Pakistan is quite clearly on international investors’ radar as its economic growth has been so positively projected by international agencies. But it is difficult to sell this radiant story.

Multilateral lending agencies, the ‘big three’ international credit rating agencies (Standard & Poor’s, Moody’s and Fitch Group), Bloomberg and other recognised global media — The Wall Street Journal, Financial Times and The Economist have recently written rave reviews on the country’s economic progress.

Although detractors scoff at such positive projections by agencies, attributing them to ‘conflict of interest’, they are silenced when the rosy economic picture is corroborated by sources such as professional firms.

A report released earlier this month by PricewaterhouseCoopers (PwC), the multinational professional services firm considered to be among the ‘Big Four’ global auditors, affirmed that Pakistan’s economy could become the 16th largest world economy by 2050 based on its gross domestic product (GDP).

“What interest could PwC have in issuing an inaccurate report”, asked a person who subscribes to the view of a ‘shinning’ Pakistan. To enthusiasts who believe in the CPEC, the country could attain an even higher slot by as early as 2025.

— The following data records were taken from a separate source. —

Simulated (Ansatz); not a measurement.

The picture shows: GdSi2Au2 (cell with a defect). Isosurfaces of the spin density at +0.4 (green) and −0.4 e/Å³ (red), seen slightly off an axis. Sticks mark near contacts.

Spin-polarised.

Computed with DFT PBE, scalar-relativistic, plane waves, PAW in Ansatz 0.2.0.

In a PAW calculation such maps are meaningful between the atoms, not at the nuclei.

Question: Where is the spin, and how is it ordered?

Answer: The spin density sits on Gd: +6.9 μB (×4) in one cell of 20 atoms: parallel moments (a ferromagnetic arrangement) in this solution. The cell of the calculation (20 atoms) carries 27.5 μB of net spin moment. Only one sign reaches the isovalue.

CEO at stock brokerage, Topline Securities, Mohammad Sohail said that it was for the first time in 8-10 years that Pakistan’ economy was being so positively projected. “But it is scarcely surprising as important indicators are positively poised and the impact is visible in the market place”.


“The long run is a misleading guide to current affairs. In the long run we are all dead”


The monthly ‘Consumer Confidence Survey’, launched jointly by the SBP and IBA shows a perpetual upward movement, month-on-month, that has now reached its peak. Sohail affirmed that such positive economic outlooks are sentiment boosters, mainly for foreign investors, as they base their investment decisions on those independent sources of information.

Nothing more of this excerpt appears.